On the "hyper" scale, House is off the charts. "I can't help it," he says. "I'm just a very excitable person. When I get into a game my voice goes up four octaves. Between innings I used to jump around and yell in the dugout. But this season I've learned to control myself a little bit." Measurably so, says Frisella. "When the phone rang in the bullpen last season," he says, "Tommy would jump a foot and a half. Now he only goes up six inches."
House received the same cool treatment as Capra on his way up. Appalled at the shabbiness of the minor leagues, he went back to USC last year to get his master's in marketing, partly so he could write a thesis foretelling "the demise of the farm system as we know it."
After years of anonymity, both Capra and House quite literally, if briefly, leaped into prominence. Buzz, so-called because of the frantic way he swung a bat as a child, was one of the most spirited combatants in last year's playoff brawl between the Reds and Mets, trading punches "to show that a little guy can take care of himself." Nicknamed Puma because of the catlike way he pounces on grounds balls, House is the fellow who caught Aaron's 715th home run ball and then sprinted it in to Henry at home plate. "Ever since I caught that ball," he says, hinting at things magical, "everything has been going good for me."
Before the season opened neither House nor Capra was very confident about his future. House, in fact, went job hunting during the winter as a hedge against being cut from the team. And Capra says that "no matter how they counted it, I was the 11th man on the Mets' 10-man staff." He did not know how fortunate that position was until Braves General Manager Eddie Robinson bought him for $35,000 during spring training and told him, "You're going to see some action in Atlanta, son."

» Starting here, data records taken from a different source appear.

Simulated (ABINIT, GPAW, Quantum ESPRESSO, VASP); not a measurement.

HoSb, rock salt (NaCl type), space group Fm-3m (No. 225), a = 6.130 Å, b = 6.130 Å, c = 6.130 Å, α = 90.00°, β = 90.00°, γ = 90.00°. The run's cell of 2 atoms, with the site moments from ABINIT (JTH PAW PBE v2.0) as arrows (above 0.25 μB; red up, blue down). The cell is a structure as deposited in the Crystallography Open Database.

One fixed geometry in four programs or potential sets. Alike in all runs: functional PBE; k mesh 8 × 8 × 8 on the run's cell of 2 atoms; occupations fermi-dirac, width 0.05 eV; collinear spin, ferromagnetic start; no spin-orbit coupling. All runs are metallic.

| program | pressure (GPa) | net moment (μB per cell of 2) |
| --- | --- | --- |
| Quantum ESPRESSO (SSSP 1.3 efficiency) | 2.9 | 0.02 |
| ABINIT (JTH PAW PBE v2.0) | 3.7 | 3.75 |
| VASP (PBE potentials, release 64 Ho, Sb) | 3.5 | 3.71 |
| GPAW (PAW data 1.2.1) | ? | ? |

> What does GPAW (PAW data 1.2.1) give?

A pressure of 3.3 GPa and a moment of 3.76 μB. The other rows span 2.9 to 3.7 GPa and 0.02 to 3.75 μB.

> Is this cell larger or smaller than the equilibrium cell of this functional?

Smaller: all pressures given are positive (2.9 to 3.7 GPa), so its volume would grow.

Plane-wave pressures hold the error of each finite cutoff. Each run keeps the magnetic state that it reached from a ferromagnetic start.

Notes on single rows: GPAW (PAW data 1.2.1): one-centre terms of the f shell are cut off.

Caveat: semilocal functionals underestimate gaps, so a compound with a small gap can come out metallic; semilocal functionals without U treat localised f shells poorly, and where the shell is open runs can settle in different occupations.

Going into the Braves' big mid-May winning streak, Capra was 0-2 and a reliever and House had pitched only 17 innings, those without undue distinction. But as the momentum gathered, the diminutive pair became the Braves' one-two punch. By last weekend, Capra had won nine straight games, including four shutouts, and had a 1.32 earned run average, the lowest among National League starters. House was 1-1 with six saves and an almost equally impressive 1.76 ERA.
No one is prouder of their performances than Herm Starrette, the Braves' new pitching coach. House, who reveres Starrette as a father figure, says, "Herm keeps telling me to think great thoughts, and it's a thrilling feeling."
Though the Braves are not yet ready to start thinking pennant, Capra does have one great notion in mind for Met Manager Yogi Berra, the man who ignored him all those long months. "What I'd like to do," he says, "is make Yogi pick me for the All-Star team."